Dive Brief:
- AI model advances and maturation of enterprise tools for agent design and deployment will let the banking industry take greater advantage of agentic AI in 2026, according to Accenture’s Top Banking Trends for 2026 report published Wednesday.
- Banks will turn to platforms from major cloud providers in order to build artificial intelligence agents that align with their brands, compliance and service standards, the report said. AI agents are already improving performance for the financial services industry in software engineering, risk management and customer service.
- “Executives must empower employees to reimagine workflows and co-design intuitive human-AI interactions that elevate work rather than replace it,” Andrew Young, Accenture’s global talent and organization lead for financial services, wrote in the report.
Dive Insight:
Banks are already reaping the rewards of agentic AI and will be working to add to the tools’ scope and capabilities throughout 2026.
“Leading banks are deploying AI agents across operations, where they work alongside employees and independently handle defined tasks,” Young said.
BNY has invested heavily in AI, with plans to build 150 AI-powered offerings to address issues throughout the bank’s operations. It has leveraged its AI platform, Eliza, to allow employees to design AI agents that can accomplish different tasks and integrated AI-powered “digital employees” that can execute on tasks with oversight.
Over the next three years, 57% of banking executives expect AI agents to be fully embedded in risk, compliance and audit functions, as well as fraud detection and transaction monitoring, according to the Accenture report. Another 56% believe AI agents will reach broad adoption in credit assessment and loan processing, as well as “know your customer” functionalities.
AI adoption is anticipated to drive up to 20% in net cost reductions for banks, according to a report from McKinsey & Co. published last year. However, the extent of banks’ cost reductions partially revolves around the industry’s ability to become fully agentic, the firm said.
It will be critical for technology leaders to support workers along the AI journey, as many employees over time might manage teams of specialized AI agents to improve productivity, according to Accenture. Indeed, nearly half of banks and insurers are creating roles to supervise AI agents, according to the World Cloud Report for Financial Services 2026, published by the Capgemini Research Institute.

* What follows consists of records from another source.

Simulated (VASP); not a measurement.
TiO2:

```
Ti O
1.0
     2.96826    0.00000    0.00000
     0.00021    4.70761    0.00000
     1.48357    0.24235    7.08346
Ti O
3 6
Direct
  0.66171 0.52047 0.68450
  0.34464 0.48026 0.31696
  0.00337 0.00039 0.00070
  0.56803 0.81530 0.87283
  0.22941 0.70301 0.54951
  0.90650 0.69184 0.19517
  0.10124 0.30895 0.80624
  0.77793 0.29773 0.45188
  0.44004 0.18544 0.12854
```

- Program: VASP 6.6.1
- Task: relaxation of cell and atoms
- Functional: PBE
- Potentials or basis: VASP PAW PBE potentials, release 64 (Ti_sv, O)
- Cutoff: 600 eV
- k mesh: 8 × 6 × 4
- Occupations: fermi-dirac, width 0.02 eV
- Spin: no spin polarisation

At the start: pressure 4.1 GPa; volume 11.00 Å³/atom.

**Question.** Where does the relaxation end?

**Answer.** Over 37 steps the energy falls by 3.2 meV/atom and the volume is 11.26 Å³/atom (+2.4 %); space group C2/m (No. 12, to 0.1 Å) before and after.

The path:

Most CIOs expect AI agents will operate under a central governance model. CIOs will need to enable real-time monitoring and telemetry tracking of AI agent activity and system interactions, as well as implement safeguards such as multiagent validation for sensitive tasks, according to Accenture.
“As AI agents become embedded across banking operations, they must be integrated into the enterprise technology stack with defined identity and access controls,” the Accenture report said. The firm recommends executives establish an agent identity framework enabling authentication, authorization and permission across operations.